Ne-Yo is speaking candidly about the real-world consequences of living openly in a polyamorous relationship, and he says those consequences have hit his wallet. The R&B singer, whose legal name is Shaffer Chimere Smith, revealed during a recent podcast appearance that business partners have walked away from potential deals specifically because of his unconventional romantic life.
The 46year old made the comments during an appearance on the Sorry We’re Cyrus podcast, hosted by Tish Cyrus and Brandi Cyrus, which was released on Thursday, May 7. Ne-Yo said that he has encountered resistance from business associates who are unwilling to align themselves with his lifestyle, with some deals falling through entirely once his polyamorous arrangement became part of the conversation.
He expressed frustration with what he sees as an inconsistency in how public figures are judged arguing that personal choices that do not harm others should not overshadow professional character or the quality of someone’s work. For Ne-Yo, the experience has underscored the ways in which being openly different can carry a professional price, even when everything being done is legal, consensual, and transparent.
Inside the household he calls a family
Ne-Yo currently lives with all three of his partners Arielle Hill, Cristina, and Moneii along with their children, under one roof. He has been in relationships with all three women for approximately three years and describes the arrangement not primarily as a romantic one, but as a community built on mutual care and shared responsibility.
The three time Grammy winner pushed back against what he called widespread misconceptions about what polyamorous life actually looks like day to day. He said that when people hear the word polyamorous, their minds immediately go to sex, when in reality the foundation of his household is something closer to intentional family-building. According to Ne-Yo, the dynamic functions more smoothly than most outsiders would expect, and he attributes that to clear communication and genuine emotional investment from everyone involved.

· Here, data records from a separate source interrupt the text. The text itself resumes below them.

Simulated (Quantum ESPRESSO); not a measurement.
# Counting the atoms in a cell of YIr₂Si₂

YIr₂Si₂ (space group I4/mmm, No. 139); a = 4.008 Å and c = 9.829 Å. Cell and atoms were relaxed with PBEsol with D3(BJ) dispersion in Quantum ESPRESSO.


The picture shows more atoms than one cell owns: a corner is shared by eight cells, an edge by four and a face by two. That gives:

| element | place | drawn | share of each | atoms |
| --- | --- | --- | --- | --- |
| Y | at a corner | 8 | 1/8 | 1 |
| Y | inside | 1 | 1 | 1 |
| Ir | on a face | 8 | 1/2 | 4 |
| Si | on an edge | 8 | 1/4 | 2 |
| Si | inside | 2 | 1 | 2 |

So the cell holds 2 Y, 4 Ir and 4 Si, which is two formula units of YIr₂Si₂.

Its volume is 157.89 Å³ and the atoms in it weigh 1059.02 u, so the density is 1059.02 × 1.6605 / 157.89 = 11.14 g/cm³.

He has previously shared that while he dates multiple women simultaneously, all three of his partners have committed to being exclusively with him a distinction he says is important for understanding the structure of his household.
Transparency as a guiding principle
Ne-Yo has been vocal about the fact that his approach to relationships changed significantly following his divorce from Crystal Renay. He described making a conscious decision after that marriage ended to never be dishonest with a romantic partner again, even when the truth might be unwelcome. That commitment to radical honesty, he says, is what shaped how his current relationships were established from the beginning.
He described going to each woman he was seeing and laying out the full picture acknowledging his feelings, being upfront about the fact that those feelings extended to others, and giving each person a genuine choice about whether to continue. In his telling, the process required each woman to opt in knowingly and willingly, and those who were not comfortable with the arrangement were given the space to leave.
He also directly addressed critics who have labeled the dynamic as degrading, rejecting that framing entirely. His argument is straightforward: no one in his household was misled, and every person present chose to be there with full information. He draws a clear line between dishonesty which he says he refuses to engage in and the structure of his relationships, which he maintains is as valid as any other.
The cancel culture conversation
Beyond the personal defense of his lifestyle, Ne-Yo used the podcast appearance to raise a broader point about how public figures are treated when they make choices that fall outside conventional norms. He argued that a person’s professional reputation and the respect they show to fans and colleagues should carry more weight than lifestyle decisions that do not affect anyone else.
The singer has previously spoken about feeling exhausted by repeated cycles of public criticism over his relationships, and his comments on the podcast suggest that frustration has only deepened as the professional consequences have become more concrete. For Ne-Yo, the loss of business deals represents something more than a financial setback it is, in his view, a form of punishment for honesty, which he finds particularly difficult to accept given how deliberately he has tried to operate with integrity.